The case stemmed from a $9,500 insurance claim for a stolen pickup truck which Warrior balked at paying.
Plaintiff attorneys around the state are sharing some documents gained through the discovery process in lawsuits brought against Warrior.
One lawyer, Robert W. Rongey of Granite City, hailed Kolker's legal work, saying, "Nobody's more familiar with them than Chris Kolker. He has devoted his short legal career" to Warrior cases.
Kolker said his firm got more than 200 phone calls immediately after the jury verdict in the Baron case "from people in the Chicago area who said they were treated in the same fashion" by Warrior.
The evidence Kolker presented in the case led St. Clair County Circuit Judge Jan V. Fiss to issue a scathing court order two weeks ago and to add punitive damages to the jury's July verdict.
Fiss castigated Warrior for "reprehensible and outrageous consumer fraud, deceptive practice and misrepresentations" which Fiss said were "deplorable."
Warrior's actions "affect many consumers and offend public policy," Fiss said.
"Evidence shows," Fiss continued, that Warrior "is likely to commit similar fraudulent acts in the future and ... committed many similar fraudulent acts in the past."
In a ruling issued on Sept. 27, Fiss, a 21-year veteran of the bench, tacked on $1.8 million in punitive damages and $50,000 for "vexatiously and unreasonably" stalling the insurance claims made by policyholder Robert L. Baron Jr. of downstate Marissa.

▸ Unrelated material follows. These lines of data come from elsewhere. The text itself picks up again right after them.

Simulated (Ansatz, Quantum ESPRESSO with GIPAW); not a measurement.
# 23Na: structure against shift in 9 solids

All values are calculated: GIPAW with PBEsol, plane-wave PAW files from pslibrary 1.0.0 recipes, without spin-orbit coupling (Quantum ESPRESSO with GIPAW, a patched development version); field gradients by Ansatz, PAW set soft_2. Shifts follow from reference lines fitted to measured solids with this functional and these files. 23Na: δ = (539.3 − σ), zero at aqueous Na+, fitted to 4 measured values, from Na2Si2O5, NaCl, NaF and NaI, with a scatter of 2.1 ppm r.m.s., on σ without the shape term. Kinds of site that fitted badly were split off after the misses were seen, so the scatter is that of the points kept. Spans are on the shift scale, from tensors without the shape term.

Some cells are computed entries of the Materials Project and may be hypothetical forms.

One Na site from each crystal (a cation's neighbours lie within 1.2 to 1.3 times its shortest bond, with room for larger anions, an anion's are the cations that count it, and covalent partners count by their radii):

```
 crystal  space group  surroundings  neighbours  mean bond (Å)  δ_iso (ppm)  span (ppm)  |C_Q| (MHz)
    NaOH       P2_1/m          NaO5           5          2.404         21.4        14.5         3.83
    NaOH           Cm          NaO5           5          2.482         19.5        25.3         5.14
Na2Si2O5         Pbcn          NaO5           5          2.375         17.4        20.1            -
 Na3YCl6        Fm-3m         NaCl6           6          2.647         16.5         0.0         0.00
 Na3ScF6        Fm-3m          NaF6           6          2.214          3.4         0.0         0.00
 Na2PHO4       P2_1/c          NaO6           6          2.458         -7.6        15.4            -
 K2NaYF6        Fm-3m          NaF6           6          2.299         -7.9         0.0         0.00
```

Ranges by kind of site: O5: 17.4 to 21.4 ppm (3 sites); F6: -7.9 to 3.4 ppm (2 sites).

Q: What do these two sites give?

Fiss also ordered Warrior to pay Kolker $190,000 in attorney fees.
The judge is scheduled to hear post-trial motions on Oct. 18 in his courtroom in Belleville, in the 20th Judicial Circuit.
Warrior Insurance Group also does business also as Gallant Insurance Co. and Valor Insurance Co.
Warrior's president and chief executive officer, James P. Hallberg, is listed in the Crain's Chicago Business list of "Who's Who in Chicago Business" for 2001.
Gallant and Valor combined are "one of the largest non-standard writers" of automobile insurance in Illinois, according to Jack Messmore, deputy director of the Illinois Department of Insurance.
Non-standard insurance is sold to drivers who have a history of auto accidents, driving under the influence, or credit problems, according to Kolker.
John D. Moss, Warrior's executive vice president for legal matters, said Fiss had barred Warrior from presenting much of its own evidence to contest the evidence presented by Kolker.
"The judge defaulted us," said Moss. "He didn't like the way we responded to discovery... Obviously, we are appealing this."
"Let me give you an idea what happens in southern Illinois when companies are defendants," said Moss. "Plaintiff attorneys will inundate them with discovery [demands]. Our attorneys have turned over tens of thousands of documents they got from us."
Moss said that plaintiff attorneys compare notes, and one will complain if he failed to receive something given to another attorney. This led to a misunderstanding with the trial judge in Kolker's case, Moss contended.
Plaintiff lawyers say Kolker's case is one of more than 260 lawsuits filed against Warrior Insurance Group or its predecessor, Allied American Insurance Co., in recent years in Illinois accusing the company of breach of contract or bad faith for failing to honor its insurance policies or seeking declaratory judgments to enforce the policies.
Kolker said he presented testimony by Warrior's own employees showing that Warrior offers a bonus program for denying or low-balling customer's insurance claims.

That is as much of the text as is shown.